Usage Pattern (Optional):

When evaluating an architectural decision, structure review using 6 Hats:

Hat	Focus	Key Questions
White Hat (Facts)	Data, information	What do we know? What data do we have? What's missing?
Red Hat (Feelings)	Intuition, emotions	How do stakeholders feel? What's the gut reaction?
Black Hat (Risks)	Critical thinking	What could go wrong? What are the pitfalls? Costs?
Yellow Hat (Benefits)	Optimism, value	What are the advantages? How does this create value?
Green Hat (Creativity)	New ideas	What alternatives exist? How can we overcome obstacles?
Blue Hat (Process)	Control, planning	What is the decision process? What's the next step?

Process: Define the decision, then have reviewers "wear" each hat sequentially. Document findings from each perspective. Synthesize for final recommendation.

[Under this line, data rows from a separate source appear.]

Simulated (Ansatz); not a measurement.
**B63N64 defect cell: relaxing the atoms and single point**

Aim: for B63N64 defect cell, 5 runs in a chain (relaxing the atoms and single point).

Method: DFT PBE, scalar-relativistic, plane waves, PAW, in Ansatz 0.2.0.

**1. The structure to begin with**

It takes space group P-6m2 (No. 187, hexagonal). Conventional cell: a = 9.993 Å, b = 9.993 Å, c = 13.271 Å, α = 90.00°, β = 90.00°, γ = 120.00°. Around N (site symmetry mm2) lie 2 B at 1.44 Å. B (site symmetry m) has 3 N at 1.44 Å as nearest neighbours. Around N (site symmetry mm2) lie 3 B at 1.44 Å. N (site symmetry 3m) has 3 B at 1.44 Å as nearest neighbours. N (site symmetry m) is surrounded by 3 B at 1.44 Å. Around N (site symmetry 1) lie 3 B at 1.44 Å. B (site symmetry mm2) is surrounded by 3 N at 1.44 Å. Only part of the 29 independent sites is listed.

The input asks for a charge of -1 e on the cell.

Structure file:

4. Issue Trees Integration¶

Purpose: Decompose complex problems into actionable sub-problems; strengthen sprint planning.

Integration Points:

File: agents/sprint-planner.agent.md — enhance goal decomposition workflow
File: agents/solution-architect.agent.md — add problem decomposition for architecture work
New Asset: Create instructions/problem-decomposition.instructions.md
Trigger: When planning a sprint goal or defining a complex project scope

Touch Points in Repository:

agents/sprint-planner.agent.md
  └─ Workflow step 1 (Accept sprint goal)
     └─ Add: "Decompose using Issue Tree: break goal into primary branches (major components), 
        then secondary branches (actionable tasks)"
  └─ Output
     └─ Include: Issue tree visualization (text-based) showing decomposition hierarchy

agents/solution-architect.agent.md
  └─ System design workflow
     └─ Add: "Map architecture to issue tree; each tree branch aligns with an architecture domain"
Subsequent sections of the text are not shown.